The American Institute of Architects ("AIA") recently published revised versions of some of its key contract documents, many of which had not been revised since 1997. Among the key documents revised is the widely used A201 entitled "General Conditions of the Contract for Construction." A comprehensive analysis of each of the revised provisions of the new A201 is beyond the scope of this article. Nonetheless, the following are some of the key changes to the 2007 version of the A201.

Dispute Resolution

Under the 1997 A201, disputes arising between the owner and contractor were first referred to the project architect for an initial decision. The 2007 A201 now allows the parties to instead hire a third party initial decision maker to attempt to resolve such disputes. If the owner and contractor do not elect to pay the additional fee and hire a third party decision maker, the project architect still may serve as the initial decision maker.

If the initial decision making process fails, under the 1997 A201, the parties were then required to attempt to mediate the dispute before proceeding to arbitration, which was the default method of binding dispute resolution. Although the parties still are required to submit to mediation before turning to either arbitration or litigation, the 2007 version of A101 (not the A201) allows the owner and contractor to select either mandatory arbitration or litigation as the method of binding dispute resolution. If neither option is selected when the contract is drafted, the default method of dispute resolution is now litigation.


The most significant change to the insurance language of the A201 is that the contractor is now required to name the owner and the architect as additional insureds on contractor’s liability policies. Additionally, the contractor is now required to obtain completed operations coverage, which must also name the owner as an additional insured.

The Project Management Liability Insurance requirement in the 1997 A201 was removed in the 2007 version. According to the AIA, feedback received during the revision process indicated that this requirement was rarely used by owners and contractors.

Financial Requirements

The 2007 A201 places restrictions on a contractor’s right to demand financial information from the owner after the work on the project commences. In the 1997 version, the contractor was permitted at any time during the project to request that the owner provide evidence of sufficient financing for the project. Under the 2007 A201, the contractor still may request such information before the work commences. After the work commences, however, the contractor may only request such information if the owner fails to make payment, if there is a material change in the work or if the contractor identifies, in writing, a reasonable concern regarding the owner’s ability to make payment in a timely manner.
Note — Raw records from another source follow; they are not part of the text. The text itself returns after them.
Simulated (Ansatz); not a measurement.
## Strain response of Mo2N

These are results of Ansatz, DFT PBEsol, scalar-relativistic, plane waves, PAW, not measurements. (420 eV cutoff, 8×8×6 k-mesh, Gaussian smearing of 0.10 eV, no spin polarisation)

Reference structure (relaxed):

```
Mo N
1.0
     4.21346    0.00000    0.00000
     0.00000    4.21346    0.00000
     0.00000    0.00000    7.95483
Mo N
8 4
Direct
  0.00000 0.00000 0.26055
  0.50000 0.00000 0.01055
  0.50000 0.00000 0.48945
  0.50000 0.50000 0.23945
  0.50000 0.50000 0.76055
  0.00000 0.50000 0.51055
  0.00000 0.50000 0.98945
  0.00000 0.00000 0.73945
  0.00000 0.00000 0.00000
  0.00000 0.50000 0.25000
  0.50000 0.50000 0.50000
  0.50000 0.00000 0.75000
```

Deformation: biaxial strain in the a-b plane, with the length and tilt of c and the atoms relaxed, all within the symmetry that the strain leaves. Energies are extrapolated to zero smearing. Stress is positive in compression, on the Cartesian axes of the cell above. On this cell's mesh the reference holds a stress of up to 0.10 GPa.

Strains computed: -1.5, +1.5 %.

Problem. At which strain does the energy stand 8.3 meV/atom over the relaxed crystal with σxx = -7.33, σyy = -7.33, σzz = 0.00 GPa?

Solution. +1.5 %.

The 2007 A201 also contains more stringent requirements regarding payment to subcontractors and suppliers. The contractor is now required to issue payment to its subcontractors and suppliers within seven days of receipt of payment from the owner. Similarly, the owner now has the right to demand that the contractor provide the owner with satisfactory evidence that it has paid its subcontractors and suppliers. If the contractor fails to provide such evidence, the owner may contact such subcontractors and suppliers directly and has the ability to issue checks made jointly payable to the contractor and the subcontractors and suppliers.

Consolidation and Joinder

The AIA documents have historically prohibited joining arbitration claims by the owner against the architect with claims against the contractor. Owners do not like that arrangement since it prevents an owner from getting its builder and designer into the same arbitration, unless they both consent. The result can be multiple, costly arbitrations and inconsistent outcomes. Owners and their lawyers routinely change that clause. In 2007, this was deleted and the owner can now join builders and designers in one arbitration.

Time Limits on Claims

In Section 13.7 of the 1997 edition of A201, the concept of an internal statute of limitations was introduced. This clause dictated when statute of limitations would begin to run. The result was that some claims were barred before they ever even occurred. The clause was often deleted, especially by owners who argued the clause is unfair, and the parties should stick with State law. The new A201 deletes former Section 13.7 and revises it to state that the applicable State law governs. AIA’s new clause says that the time limit for commencing claims is determined by State law, but in any case not more than 10 years after Substantial Completion.